A reader writes:
I am a member of a two-person team, and we need a new software tool badly. It will save us many hours per release cycle and will improve the quality and usability of our product by a dramatic amount. Another reason my teammate and I are so invested in getting this tool is because it will give us far more opportunity for learning and actual career skill improvement than sticking with our old, antiquated toolset (some of the software is literally a decade old!). The tool was approved at the end of last year, but it has still not been ordered, and I found out today that there might not be room for this tool in our department’s budget after all.
My teammate and I will be making a case for the tool this Friday, with hard information and numbers on how it will save us time and improve our product, but I’ve gotten the impression that it might still not be enough to convince the upper managers.

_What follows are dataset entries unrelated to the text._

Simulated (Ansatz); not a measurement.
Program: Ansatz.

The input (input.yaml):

Would it be out of line to volunteer to take a pay cut for this year to cover the cost of the tool? It would not be an unmanageable or unreasonable amount of money for me (spread out over the rest of the year), and it would be a one-time cost and not a recurring annual cost.
Don’t do this.
First, it’s going to come across as “I know better than you do how the company should be spending its resources and since you won’t make the right call, let me make it easier for you.” It’s also such an unusual thing to offer that it’s going to seem … well, not naive, exactly, but just sort of unaligned with how this stuff generally works.
Second, it might not matter, because salaries and software often come out of completely different budgets.
Third, it could have consequences that you don’t yet realize. You’re thinking of this pay cut as you essentially “paying for” the software yourself, but you’d be setting yourself up for any or all of the following possibilities:
* Your company could agree to the cut for one year and then freeze salaries next year, which could mean your salary wouldn’t be raised back to its current level, despite your agreement.
* If your company provides 401K matching based on your salary, you could receive fewer matching funds this year than you would otherwise earn.
* If you found yourself looking for a job for any reason, and the company insisted on knowing your current salary (a ridiculous but not uncommon practice), you could end up with a lower offer than you would otherwise have received.
Fourth, in addition to all this, they’re simply unlikely to take you up on your offer. When they choose not to order this software, what they’re saying is that they’ve judged other expenses to be higher priorities. Those decisions about priorities won’t change just because you make this offer.
Fifth, if they did take you up on your offer, they’d be revealing that they’re a pretty messed up company, because they should not allow you to personally shoulder an expense like this. Not unless you’re an owner or partner, and possibly not even then.
Ultimately you’ve got to accept that this one just isn’t your call, as much as you’d like to be able to make it happen.